I answered telling interviewer kernel logical addresses can't be swapped out and hence make message queue more robust in a situation where we have to retrieve some data from message queue after any process crash.
I am not sure this is right answer.
Also interviewer then asked why shared memory is not part of kernel address space ?
I couldn't really think of it why is it so.
Can anyone please address these two questions?
I would say message queues are maintained in kernel space for (a) historical reasons and (b) architectural reasons -- they are modeled as a kernel-managed resource: they are only created, modified, and deleted according to the defined API. That means, for example, once a process sends a message, it can't be modified in flight, it can only be received. Access controls are also imposed on objects in the queue. Managing and enforcing the details of the API would be difficult if it were maintained in user space memory.
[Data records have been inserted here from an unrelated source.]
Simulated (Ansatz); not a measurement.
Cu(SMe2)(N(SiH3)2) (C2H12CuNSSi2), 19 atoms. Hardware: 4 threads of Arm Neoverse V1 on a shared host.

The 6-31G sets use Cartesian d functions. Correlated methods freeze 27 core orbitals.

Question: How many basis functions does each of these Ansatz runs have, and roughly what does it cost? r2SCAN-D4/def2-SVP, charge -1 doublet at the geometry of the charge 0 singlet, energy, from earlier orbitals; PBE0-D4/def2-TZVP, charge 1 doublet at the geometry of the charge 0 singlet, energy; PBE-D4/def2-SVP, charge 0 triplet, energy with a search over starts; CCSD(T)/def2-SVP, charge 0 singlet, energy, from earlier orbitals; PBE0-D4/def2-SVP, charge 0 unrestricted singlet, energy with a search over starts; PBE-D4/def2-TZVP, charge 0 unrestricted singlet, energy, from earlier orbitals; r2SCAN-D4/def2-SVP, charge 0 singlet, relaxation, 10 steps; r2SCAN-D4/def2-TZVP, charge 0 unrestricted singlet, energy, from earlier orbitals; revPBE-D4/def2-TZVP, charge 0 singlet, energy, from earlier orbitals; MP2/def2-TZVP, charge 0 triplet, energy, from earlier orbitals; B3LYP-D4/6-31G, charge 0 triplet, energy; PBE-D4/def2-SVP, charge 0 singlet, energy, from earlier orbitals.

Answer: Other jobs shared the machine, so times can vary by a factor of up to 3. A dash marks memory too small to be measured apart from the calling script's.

That being said, apart from the security/assurance aspects, you probably could actually implement message queues with the same API using a shared memory area and have it be completely transparent to consuming applications.
For shared memory itself, the key is it's shared. That means in order to fulfill its function, it must be accessible in the virtual address spaces of process A and process B at the same time. If process A stores a byte at a given offset in the shared memory, process B should (ideally) see that modification near-instantaneously (though obviously there will always be a potential for cache delays and so forth in multi-processor systems). And user-space processes are never allowed to directly modify kernel virtual addresses so the shared mapping must be created in user virtual address space (though there's no reason the kernel could not also map the same region into kernel virtual address space).
Unlike share-memory, message queue can be implemented in kernel space is because the content of each element of queue is just a COPY action between user space and kernel address space when transferring data between two user processes. Hence there is no any chance that user can destroy kernel memory space via memory pointer. It is similar to that Linux uses copy_to_user() and copy_from_user() to protect kernel from user's careless.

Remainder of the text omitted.